The main character is a high-school student named Clifford 'Kip' Russell, whose whimsical (read the first two pages, probably the most humorous in the book, and you'll see what I mean) and quite odd father has pushed him through his awkward education. (Footnote: The time period is strange, including obvious 50's elements -- Kip works as a soda jerk in a drug store -- but with technologically advanced portions, like moon tours and an evolved UN.) Ready to go to college, Kip instead yearns to see the moon. Entering in a soap contest, he devotes a large portion of his life to advertising Skyway Soap and receives a spacesuit. This suit leads to his kidnapping by an insidious space pirate. And so the adventure begins..

Accompanied by a bratty girl genius and a motherly Vegan (see "Barlowe's Guide to the Extraterrestrials"), the unlikely hero trudges 40 miles across the moon, gets drugged, spends a week in a dungeon, almost freezes to death and sees Vega and the place where the region's life began. I found a great deal of the story fascinating, from the lifestyle of the Vegans to the 1958 description of the moon and Pluto. The adventure comes to a close with a page-turning trial in which Kip must determine the fate of mankind and the ending is extremely weird.
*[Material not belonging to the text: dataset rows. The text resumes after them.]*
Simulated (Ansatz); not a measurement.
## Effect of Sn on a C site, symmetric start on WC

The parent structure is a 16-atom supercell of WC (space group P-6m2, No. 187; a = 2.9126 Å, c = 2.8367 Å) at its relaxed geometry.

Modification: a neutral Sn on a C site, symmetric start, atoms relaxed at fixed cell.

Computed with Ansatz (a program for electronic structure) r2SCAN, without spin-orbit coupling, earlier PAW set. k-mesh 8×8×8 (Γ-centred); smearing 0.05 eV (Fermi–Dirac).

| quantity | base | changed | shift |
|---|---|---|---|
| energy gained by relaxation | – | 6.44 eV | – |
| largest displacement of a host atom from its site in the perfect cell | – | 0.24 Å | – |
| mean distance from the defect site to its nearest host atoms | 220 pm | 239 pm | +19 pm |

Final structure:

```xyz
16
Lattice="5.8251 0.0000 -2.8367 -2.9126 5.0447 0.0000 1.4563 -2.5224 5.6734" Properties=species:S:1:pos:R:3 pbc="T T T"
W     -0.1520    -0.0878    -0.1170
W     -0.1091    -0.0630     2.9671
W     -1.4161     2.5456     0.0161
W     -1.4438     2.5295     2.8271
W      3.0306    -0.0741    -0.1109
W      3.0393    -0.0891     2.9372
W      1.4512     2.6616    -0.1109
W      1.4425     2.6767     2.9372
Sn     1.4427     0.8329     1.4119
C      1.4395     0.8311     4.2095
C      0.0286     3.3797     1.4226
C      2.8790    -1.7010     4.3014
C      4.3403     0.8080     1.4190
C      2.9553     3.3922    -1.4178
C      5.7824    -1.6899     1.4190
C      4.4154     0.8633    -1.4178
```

The story may sound like a space fairy-tale, but plenty of science is packed in here (cosmology, mathematics, Roman history, and more about spacesuits than I'm sure you'll ever care to know -- during the Moon trek) but the way it's written (there is an unusual proliferance of the phrase, "I shut up," for example) will compel you back most of the time. One bad flaw: some pieces of the plot are never explained. How did the pirates take Tombaugh Station? Or, what exactly were the pirates' motives? Overall, though, you'll probably like this novel.

Rating: 4
Summary: A stellar novel
Comment: Have Space Suit - Will Travel, is an excellent example of Heinlein's juvenile works in his early career. The plot is deceptively simple. Clifford 'Kip' Russel is an average (but fairly bright) teenager who wins a second hand space suit in a contest. Through the influences of his father, and his own desire to visit the moon he educates himself and brings his dump-ready space suit up to operational readiness. Of course he becomes enmeshed in an interstellar plot filled with exotic life forms and intergalactic politics.
Like so many of Heinlein's novels this one draws you in with its adventure and accessible characters. As always, the plot is built upon a foundation of solid science and technology. It is a wonderful way to press knowledge on young people in a palatable format. I know it worked on me as a youngster.
One of the things I love about this book is its datedness. While it is nominally science fiction it provides a fascinating view of the life and culture of the 1950's. As is so often the case with science fiction they make drastically unrealistic leaps with their visions of the future, while society and its moral and political structures remain fixed as they were when the novel was written.
Despite its having been aimed for a pubescent audience, I find myself digging this one out to read at least once a year. I would highly recommend it to you as well.

Rating: 5
Summary: Dated SF that still works well.
Comment: Capsule Summary: Kip wants to go to the moon, but tickets are far too expensive. He enters a contest, and ALMOST wins the trip... but, instead, gets a spacesuit. His decision to keep the spacesuit and refurbish it is the catalyst that sends him on a literally Galaxy-spanning series of adventures, starting with an alien invasion and ending with the fate of the entire Earth resting in the balance!

Review: This, like Citizen of the Galaxy, is one of RAH's best "juvenile" novels. Unlike the latter, however, Have Spacesuit... retains the flavor of the era in which it was written; overall, Heinlein did not extrapolate much on the civilization of Kip's time and it is -- especially where Kip lives -- still a mirror of the 1950s, right down to the way in which television programs were promoted. This isn't really a failing of the book, as it's a useful sort of mirror to look at the past in, and other than that it isn't dated much. The prose reads smoothly, the characters are fun, and like so many other RAH juvenile heroes Kip has to THINK his way out of his problems.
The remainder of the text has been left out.